The title of my book, Crisis? What Crisis?, comes from one of the most celebrated political misquotes of the 1970s (kind of a modern equivalent of ‘Let them eat cake’) as expressed in a Sun headline on 11 January 1979.
The context was the coldest January in Britain since 1963, and a strike by the drivers of oil tankers and lorries. The resultant fuel shortage was raising the forecourt price of petrol by up to 400%, panic buying was creating food shortages, and there were reports that two million workers could be laid off if the situation continued.
Meanwhile Jim Callaghan, the Labour prime minister, was out of the country on a six-day summit meeting on the agreeably warm Caribbean island of Guadeloupe.
When he flew back, he told the reporters gathered to greet him that things weren’t as bad as they made out: ‘I don’t think that other people in the world would share the view that there is mounting chaos,’ he said in the reassuring, emollient tones that had served him so well over the years.
And the Sun summed up his comments in that famous headline: Crisis? What Crisis?
He hadn’t actually said that, hadn’t even used the word ‘crisis’, but the expression attached itself to him instantly and came to symbolize the Labour government’s apparent dislocation from reality. And the main reason that it stuck was that it was already in common usage.
The phrase came originally from the 1973 film of Frederick Forsyth’s novel, The Day of the Jackal (though not from the book). By the winter of that year, during the oil crisis that helped bring down the Conservative government of Edward Heath, it was being used as a headline in the Daily Mail. It even turned up in the Sun itself in 1974, trailing a television programme in which David Dimbleby looked at American portrayals of contemporary Britain. And in 1975 the progressive-pop band Supertramp released a hit album with the title.

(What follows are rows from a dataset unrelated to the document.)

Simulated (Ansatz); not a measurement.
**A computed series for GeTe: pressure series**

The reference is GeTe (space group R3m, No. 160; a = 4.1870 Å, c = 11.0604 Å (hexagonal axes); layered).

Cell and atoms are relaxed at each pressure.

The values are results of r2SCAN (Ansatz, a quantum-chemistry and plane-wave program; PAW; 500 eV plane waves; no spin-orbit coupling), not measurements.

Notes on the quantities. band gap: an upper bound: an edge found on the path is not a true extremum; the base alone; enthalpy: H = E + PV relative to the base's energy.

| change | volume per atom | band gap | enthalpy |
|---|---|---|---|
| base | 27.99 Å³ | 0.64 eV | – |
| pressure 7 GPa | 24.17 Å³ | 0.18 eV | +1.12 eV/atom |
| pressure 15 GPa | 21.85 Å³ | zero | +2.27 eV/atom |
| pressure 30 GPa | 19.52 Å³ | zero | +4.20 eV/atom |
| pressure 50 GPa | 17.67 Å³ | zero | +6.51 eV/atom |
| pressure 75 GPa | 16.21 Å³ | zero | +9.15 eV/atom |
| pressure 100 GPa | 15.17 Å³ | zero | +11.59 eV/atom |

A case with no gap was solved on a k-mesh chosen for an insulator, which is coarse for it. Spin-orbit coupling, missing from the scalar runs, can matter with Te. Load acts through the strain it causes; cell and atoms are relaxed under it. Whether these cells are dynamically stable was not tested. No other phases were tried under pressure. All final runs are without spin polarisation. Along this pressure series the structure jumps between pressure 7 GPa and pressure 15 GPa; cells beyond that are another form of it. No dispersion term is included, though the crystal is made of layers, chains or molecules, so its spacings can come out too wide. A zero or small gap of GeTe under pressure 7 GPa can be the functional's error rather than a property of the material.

In short, the words were already in the air, waiting to be given the killer application.
The other great cliché of January 1979 was ‘the winter of discontent’. And again it wasn’t a new coinage for British politics in the ‘70s. A headline in London’s Evening Standard in February 1974 read: The Winter of Our Discontent. That was during the three-day week that Heath had called in response to industrial action by the miners.
In both cases, then, the phrases ‘crisis? what crisis?’ and ‘the winter of discontent’ were originally employed to refer to a Conservative administration, but went on to become primarily associated with a Labour government. As I point out in the book:
‘Thus did 1978-79 adopt the linguistic imagery – and eclipse the memory – of 1973-74, so that the Labour Party became associated with all the ills of 1970s Britain, as though the pre-Thatcher Tories had never really existed, or rather as though they had been closet socialists all along. In future years the phrase “the winter of discontent” would frequently prompt confused memories of the three-day week, alongside the genuine events of the Callaghan era.’
And the reason I’m prompted to write this blog-entry is that I just came across a page on the BBC website that includes these words:
‘Mrs Thatcher came to power during an especially creative period for UK music in the early aftermath of the punk rock movement which had experienced its first stirrings three years earlier.
‘Set against a backdrop of a three-day week and the winter of discontent, homegrown protest music began to flourish like never before, giving a voice to a young disenfranchised audience.’
You see what I mean? The three-day week was in January-February 1974; its imposition was an act of desperation by a Tory cabinet that included Margaret Thatcher. Nothing to do with what is meant here by the winter of discontent, which occurred five years later under Jim Callaghan.
But it all gets mixed up together. And it shouldn’t, you know, it really shouldn’t.